EXTREMELY FINE. THIS IS ONE OF THE BEST-CENTERED EXAMPLES OF THE 1918 24-CENT INVERTED JENNY. A TRULY REMARKABLE STAMP.

The original sheet of one hundred Inverted Jenny errors was purchased by William T. Robey on May 14, 1918, the first day the stamps went on sale in all three principal airmail route cities: Washington, D.C., New York and Philadelphia. Robey bought the sheet for its $24 face value at the New York Avenue Post Office window in the District of Columbia. On Sunday, May 19, Robey agreed to give Eugene Klein, a prominent Philadelphia stamp dealer, a one-day option to buy the sheet for $15,000. Klein exercised his option on Monday, May 20, in a late afternoon phone call, and he confirmed it with a registered letter to Robey sent in the evening mail. The sheet was delivered to Klein’s office by Robey and his father-in-law on the following day, Tuesday, May 21, 1918.

No later than Monday, May 20, the day Klein exercised his option, he had arranged to sell the sheet for $20,000 to Colonel Edward H. R. Green. Half of the $5,000 profit went to Klein’s partners, Percy McGraw Mann and Joseph A. Steinmetz. Klein was then authorized by Colonel Green to divide the sheet into singles and blocks, and to sell all but a few key position blocks.

Despite the great rarity and value of Inverted Jenny stamps, many of the original hundred have been mistreated by collectors over the years. Colonel Green himself allowed moisture to affect some of the stamps he retained. Eight straight-edge copies that Klein was unable to sell and returned to Colonel Green were found in Green’s estate stuck together in an envelope (they were soaked and lost their gum). Other examples have become slightly toned from improper storage and climatic conditions. Hinge removal has caused thins and creases in numerous stamps, and one was physically Scotch-taped to an exhibit page. Another was nearly lost to philately forever when it was swept up in a vacuum cleaner.

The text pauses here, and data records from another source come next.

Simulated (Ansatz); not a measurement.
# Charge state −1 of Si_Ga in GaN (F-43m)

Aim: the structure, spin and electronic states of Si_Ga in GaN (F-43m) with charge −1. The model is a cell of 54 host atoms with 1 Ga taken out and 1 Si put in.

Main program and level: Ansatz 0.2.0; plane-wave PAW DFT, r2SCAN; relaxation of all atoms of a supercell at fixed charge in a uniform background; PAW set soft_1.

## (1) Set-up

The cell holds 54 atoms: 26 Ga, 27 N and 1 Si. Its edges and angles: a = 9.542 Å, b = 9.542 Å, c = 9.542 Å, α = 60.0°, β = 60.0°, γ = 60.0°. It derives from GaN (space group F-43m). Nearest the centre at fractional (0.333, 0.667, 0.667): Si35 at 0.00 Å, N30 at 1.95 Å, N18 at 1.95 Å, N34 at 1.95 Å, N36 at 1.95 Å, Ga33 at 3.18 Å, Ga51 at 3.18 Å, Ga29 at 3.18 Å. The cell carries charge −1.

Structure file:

The stamp offered here -- Position 86 -- was first offered at auction in a November 1944 sale of the Colonel Green collection as part of the unique plate number and arrow block of eight. The plate block of eight was purchased at the Green sale by dealer Y. Souren acting as agent for noted collector Amos Eno, heir to a New York real estate fortune. Eno broke the block of eight into the unique plate block of four, a bottom arrow pair, and two singles. This stamp was offered as a single in the 1950 auction of the Eno collection. Its next appearance at auction was in the 1999 Siegel sale of the “Argentum’ collection, formed by long-time Weill client, Dr. James Alden Graves. It is likely that the Weills placed the stamp privately in one or more collections between the time it appeared in the 1950 Eno sale and the 1999 Siegel sale.

Ex Colonel Edward H. R. Green, Amos Eno and Dr. J. A. Graves (“Argentum”).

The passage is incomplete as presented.